A very quick conversion from formulating the idea of cafe bars to the liberalisation of the restaurant trade (long a tenet of PD policy) was an amazing volte-face, but it worked in that he slightly, but only slightly, mollified the Fianna Fáil party, but in turn every restaurant can now in effect become a cafe bar.

McDowell went to the Fianna Fáil parliamentary meeting on Tuesday evening, and it was indeed an interesting occasion. The room on Floor 5 was thronged. Usually there has been a huge turnout like that only at times of attempted coups or votes on leadership. But for McDowell the troops were out.

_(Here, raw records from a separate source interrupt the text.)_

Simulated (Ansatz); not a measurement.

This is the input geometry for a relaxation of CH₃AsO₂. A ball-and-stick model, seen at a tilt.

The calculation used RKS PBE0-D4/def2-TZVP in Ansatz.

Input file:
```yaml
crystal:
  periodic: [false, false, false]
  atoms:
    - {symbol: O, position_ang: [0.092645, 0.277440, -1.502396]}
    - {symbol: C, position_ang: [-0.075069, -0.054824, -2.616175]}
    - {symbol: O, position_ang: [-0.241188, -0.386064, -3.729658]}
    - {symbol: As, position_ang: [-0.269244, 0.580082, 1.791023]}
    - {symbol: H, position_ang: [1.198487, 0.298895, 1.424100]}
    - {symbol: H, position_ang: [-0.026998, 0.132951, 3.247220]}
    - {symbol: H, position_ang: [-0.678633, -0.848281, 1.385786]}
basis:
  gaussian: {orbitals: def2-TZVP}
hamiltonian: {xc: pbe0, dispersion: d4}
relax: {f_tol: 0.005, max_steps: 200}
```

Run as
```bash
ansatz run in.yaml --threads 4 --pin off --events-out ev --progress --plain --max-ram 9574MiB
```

How did he handle it? He was nervous but bullish at the same time. He came with a fine shield in Noel Grealish, PD deputy for Galway, who got a great cheer when he came in. Michael himself, when he had finished his speech, got a polite clap, as he later got when he was leaving.

Fianna Fáil backbenchers were mollified but also a trifle miffed, and Drapier feels that many would have liked a bloody and triumphant outcome at what was a contrived and controlled issue.

The most interesting part of the meeting was when the Minister was summing up. He cautioned them "that to resist all change, for all the wrong reasons, would be very bad", and there were many who knew exactly what he meant. The breakup of Fianna Fáil and the PDs is now quite clear.

So what are to be the great causes? Not Aer Rianta, because the public don't care one bit who owns and runs the terminals as long as they can get away quickly.

It will not be on cafe bars because the public would just laugh uproariously at that type of pretext.

But it will be on the idea of reform. The mantra of the PDs was be-radical-or-redundant, and for the breakup and the next election their slogan will be reform-or-be-redundant. It is a potent message and will cover health reforms and legislative reforms in all areas.

PDs will say they wanted to do so and so but were not allowed by Fianna Fáil. There is danger in this for the major party, but no doubt Bertie Ahern is well aware of it.

And now to the polls. Make no mistake about it, the results were good for the proposed Fine Gael-Labour coalition.

Drapier knows it is boring to keep repeating that polls are just a snapshot in time, but that is what they are. But they held out more than crumbs of comfort to the proposed alternative.

They now need to develop policies and put them before the electorate in a sequence, well before the general election. It will not be enough to shout their slogan "Time for a change".

The next poll showed us that voters still wanted Fianna Fáil in any proposed coalition. The final poll on Europe echoed everything we all know.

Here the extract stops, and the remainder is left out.